Tuesday, April 9, 2013
The Attributes of God (What God are we Talking About?)
As we start looking at the attributes of God, let’s start with this one passage. It’s the well-known account of Moses returning to the mountain to get the second copy the commandments:
Ex 34:5-7 Then the LORD came down in the cloud and stood there with him and proclaimed his name, the LORD. And he passed in front of Moses, proclaiming, "The LORD, the LORD, the compassionate and gracious God, slow to anger, abounding in love and faithfulness, maintaining love to thousands, and forgiving wickedness, rebellion and sin. Yet he does not leave the guilty unpunished; he punishes the children and their children for the sin of the fathers to the third and fourth generation."
First we must determine just who it is we’re talking about. God has many names throughout Scripture, but the first we need to look at is the LORD. In our English translations, when we see it written with all capital letters, it is the following the Jewish tradition of never speaking the name by which God referred to himself when He spoke to Moses in the burning bush. It means “I am who I am” and today we use the word Jehovah to indicate that same proper name. In that we see that He defines himself. We do not, we cannot—and, might I add, we dare not—define God according to what we wish Him to be. It was He who spoke the Earth into being, and breathed life into all creatures, ending with man, and then said “It is very good.”
He is compassionate and gracious. The image that compassion should bring to mind is like that of cuddling a much loved child. Among my favorite memories are those of my kids cuddled up with me in my chair or on the couch while I’ve read them stories, comforted them when they’ve been upset, or maybe just snuggled with them as they drifted off to sleep. To grasp the concept of gracious, imagine again a child, this one struggling with some kind of problem. You stop, bend over or kneel down to help. There’s no obligation to do so, you do it only because it’s a child and it’s in your nature to enjoy helping children. Such is the nature of God. We are His children; it’s His nature to help us. We could probably follow up on that last picture by thinking of trying to help a child put a square peg in a round hole. We know it won’t work, but he just keeps trying to do it his way. (NOTE: I raised boys—I’m sure it’s the same for girls!)

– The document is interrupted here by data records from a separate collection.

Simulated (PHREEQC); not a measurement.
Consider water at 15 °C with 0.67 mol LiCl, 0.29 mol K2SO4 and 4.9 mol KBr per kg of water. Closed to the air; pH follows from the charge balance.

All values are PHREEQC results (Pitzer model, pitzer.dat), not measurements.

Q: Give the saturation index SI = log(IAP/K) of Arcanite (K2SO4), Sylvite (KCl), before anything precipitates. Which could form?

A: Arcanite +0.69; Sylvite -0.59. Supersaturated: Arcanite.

God is slow to anger, at least as we see it. In Biblical history He waited generations, giving ample time for His people, the Nation of Israel, to repent and return to Him. When they repented and returned, He forgave them…and then they rebelled again. He waited and waited forgiving years of repeated rebellion; but ultimately he acted. He did so justly. He punished the guilty. Without punishment for the guilty, there is no justice. We’ll deal with that another time.